The big words rolled off the little boy’s tongue. It is not certain if he grasped the meaning of what he just read aloud off a wall at VJT Hall in Thiruvananthapuram.
Mel vasthram dharichu raniye kandu; yuvathiyude mulayaruthu. The woman’s breasts were cut off for going to meet the princess wearing upper garments.
Nonchalantly, the boy went off to read the next exhibit out of the many placed in the hall celebrating the 82nd anniversary of the Temple Entry Proclamation in Kerala – in the then Thiruvithamkoor (Travancore). The proclamation was issued by Maharaja Chithira Thirunal Balarama Varma in 1936 abolishing the ban on lower caste people entering Hindu temples.
The incident the little boy read out happened in the 18th century when a Nair woman from Kerala had gone to see Europe and on coming back home, thought it alright to visit the princess of Attingal wearing the upper garment. In those days Nair women were expected to lower their upper garment and bare their breasts at palaces and temples. The Europe traveller was punished for her act. Her breasts were cut off in front of the princess, it is recorded in history.
Exhibit on incident of Nair woman's breasts being chopped off for wearing upper garment to palace
Quite a lot of the incidents exhibited as old documents, proclamations and pictures have come up at discussions, in history books and awareness classes. Some are forgotten, perhaps in the relief that it happened before our time. But if you look at the exhibits, at the stories we have chosen to forget, you are transported to those days when a surprising majority thought it alright to subject humans to such inhumanity, that they even rejoiced in seeing the pain of others they thought lowly.
Slavery in Kerala
Thiruvithamkoor is a place that once had slavery. People were sold and bought for prices that varied from half a parrah (unit) to six parrahs of paddy per year, depending on their physical ability.

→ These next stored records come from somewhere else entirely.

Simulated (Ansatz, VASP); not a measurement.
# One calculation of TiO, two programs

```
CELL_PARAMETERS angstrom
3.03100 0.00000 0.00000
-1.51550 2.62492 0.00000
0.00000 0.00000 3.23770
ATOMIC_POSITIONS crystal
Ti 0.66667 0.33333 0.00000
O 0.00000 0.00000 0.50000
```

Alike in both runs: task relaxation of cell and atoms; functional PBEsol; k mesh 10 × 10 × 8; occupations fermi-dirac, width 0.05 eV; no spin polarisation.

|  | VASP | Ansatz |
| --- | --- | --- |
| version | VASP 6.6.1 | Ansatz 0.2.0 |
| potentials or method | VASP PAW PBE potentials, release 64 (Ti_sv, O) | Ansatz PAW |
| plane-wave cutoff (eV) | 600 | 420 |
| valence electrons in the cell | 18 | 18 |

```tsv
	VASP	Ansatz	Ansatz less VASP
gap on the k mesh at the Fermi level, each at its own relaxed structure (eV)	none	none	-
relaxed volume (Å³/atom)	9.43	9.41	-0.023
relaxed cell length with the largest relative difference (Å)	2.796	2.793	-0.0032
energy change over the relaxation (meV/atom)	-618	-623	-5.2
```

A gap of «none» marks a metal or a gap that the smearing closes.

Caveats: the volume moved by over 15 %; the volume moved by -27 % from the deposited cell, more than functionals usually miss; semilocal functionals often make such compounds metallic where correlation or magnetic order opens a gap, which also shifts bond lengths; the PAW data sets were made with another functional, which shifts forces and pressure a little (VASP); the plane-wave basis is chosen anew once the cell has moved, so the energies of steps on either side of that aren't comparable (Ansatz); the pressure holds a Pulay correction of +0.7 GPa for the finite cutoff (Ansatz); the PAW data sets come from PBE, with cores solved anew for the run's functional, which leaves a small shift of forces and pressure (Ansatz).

The proclamation banning slavery in Kerala in 1865
Caste made some not just untouchable to others, but even the sight of them was believed to bring impurity. Distances were assigned for every caste, the number of feet they should stand away when an upper caste Brahmin walked the streets. Twelve for the Kshatriyas, 24 for Nairs, and for Ezhavas to Paravas, it varied from 36 ft to 100 ft.
Lower caste people, beginning from Ezhavas, could not walk on public paths or get an education. That’s what renaissance leader Ayyankali opposed among many other social injustices. He undertook the ‘Villuvandi samaram’ to fight for the rights of the lower castes to travel on public roads. He got a girl called Panjami enrolled in the Ooruttambalam School after children of every caste were officially allowed to get an education. But upper caste men set fire to the classroom she sat in. The bench that she sat on is still kept safe, in her memory.
Heroes break away chains of slavery
Ayyankali was also behind the Kallumala samaram. Women of lower caste, those days, were forced to wear chains of stones or glass pieces as a symbol of slavery. Ayyankali organised a protest against this and got women to break those chains away.
Exhibit on the incident of lower caste women breaking chains, which were symbols of slavery
Other major and lesser known heroes came up with fights of their own. Sahodaran Ayyapan started mishra bhojanam, where people of upper and lower castes ate together, as a way to fight. Vaikunda Swami used panthi bhojanam (community feast) to challenge untouchability. He was arrested and lodged in Singarathoppu prison, till he was released with the help of his student, Thycaud Ayya.
Many fought their own lone fights, cruelly punished for it later. Even before the famous Vaikom Satyagraha, a lower caste man called Kannan Thevan entered the Poothotta temple. He was arrested. When released, he came to take part in the Vaikom Satyagraha. Attackers poured pacha chunnambu (quicklime) and kambattikara into his eyes and his vision was affected. He was taken to jail and further tortured, and freed only when the Satyagraha ended.
Exhibit on the attack of Kannan Thevan while participating in Vaikom Satyagraha
Another landlord called Arattupuzha Velayudha Panicker, an Ezhava leader, organised a protest by getting lower caste women to wear gold nose studs. That was in 1859 when an Ezhava woman from Pandalam wore a nose stud and upper caste people snatched it away. In 1818, an order was given allowing lower caste women to wear jewellery, but it didn’t stop the attacks. Panicker also built his own temple and got Ezhavas to enter some temples in Changanassery.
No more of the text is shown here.